A bill heard in state House and Senate committees this year is a classic case of a solution in search of a problem. Democratic lawmakers have proposed regulating how initiative signature-gatherers get paid, among other new requirements. Signature fraud, they say, is the basis for interfering with the people’s exercise of direct democracy.
Only there is little to no fraud occurring, according to two people who would know. Both Secretary of State Steve Hobbs, a Democrat, and Republican Sam Reed, who previously held Hobbs’ job for three terms, testified that the state’s signature verification system is robust and effective. As custodians of the state’s elections, past and present, the two told the committees the system works.
That should be assurance enough. SB 5973, sponsored by State Sen. Javier Valdez, D-Seattle, is unnecessary and creates unwise barriers to an initiative process Washingtonians have supported for more than a century. Democrats in Olympia should stop trying to meddle in it.
In the U.S., direct democracy is in contraction. Last year, The Associated Press found about 40 bills in legislatures across the country that proposed changing or restricting the initiative process. Most often, the restrictions were in Republican-controlled states where activists pursued signatures for progressive measures, such as defending abortion rights. The party dynamic may be different in those states, but Democrats here are resorting to the same tactics.

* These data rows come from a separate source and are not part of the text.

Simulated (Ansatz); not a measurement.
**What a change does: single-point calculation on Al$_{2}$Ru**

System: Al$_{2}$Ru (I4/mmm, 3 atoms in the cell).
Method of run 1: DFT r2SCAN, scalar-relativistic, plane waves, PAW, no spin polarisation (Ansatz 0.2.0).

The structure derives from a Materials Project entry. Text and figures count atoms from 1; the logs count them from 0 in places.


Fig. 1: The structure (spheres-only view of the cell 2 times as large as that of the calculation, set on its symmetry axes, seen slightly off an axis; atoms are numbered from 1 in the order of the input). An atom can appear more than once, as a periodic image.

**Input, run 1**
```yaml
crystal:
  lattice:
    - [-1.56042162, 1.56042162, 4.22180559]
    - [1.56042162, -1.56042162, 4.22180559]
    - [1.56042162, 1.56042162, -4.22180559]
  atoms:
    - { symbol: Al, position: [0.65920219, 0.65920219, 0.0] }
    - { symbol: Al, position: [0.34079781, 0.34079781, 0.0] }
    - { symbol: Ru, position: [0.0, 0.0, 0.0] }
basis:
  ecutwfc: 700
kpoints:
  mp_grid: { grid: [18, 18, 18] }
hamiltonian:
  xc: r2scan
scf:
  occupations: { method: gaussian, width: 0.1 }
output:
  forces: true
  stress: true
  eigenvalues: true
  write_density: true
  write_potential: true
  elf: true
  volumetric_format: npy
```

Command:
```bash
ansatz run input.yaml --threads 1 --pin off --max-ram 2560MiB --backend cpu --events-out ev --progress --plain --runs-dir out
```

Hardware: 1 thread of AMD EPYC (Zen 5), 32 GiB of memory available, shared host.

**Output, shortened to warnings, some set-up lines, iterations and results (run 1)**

In a practical sense, the bill would ban initiative workers from being paid by the signature. Some proponents of that prohibition argue only the rich and powerful can run initiatives. Yet when California Gov. Jerry Brown vetoed a similar bill in California in 2018, he noted banning pay-by-signature would “drive up the cost of circulating ballot measures, thereby further favoring the wealthiest interests.” So much for getting money out of politics.
The bill also calls for initiative petitioners to gather 1,000 signatures before even qualifying as a campaign to go on to garner the rest. Hobbs noted the simple act of raising the filing fee to $156 has slowed initiative filings from 346 in 2020 to 47 this year. Creating another hoop to jump through means Hobbs’ office will have to vet those signatures first, which is “going to slow (the initiative process) way, way down,” he testified.
If lawmakers were sincere in their efforts to eliminate fraud, they could raise the penalties for committing it to provide a further deterrent, as Hobbs has suggested.
Washington state’s Democrats should recognize that by attempting to clamp down on the initiative process, they are taking the same page out of a playbook majority Republicans are using in states where Democrats are in the minority. Suppressing the voices of people whom the majority may disagree with is antipolitical — and equally wrong, no matter the party that’s doing it.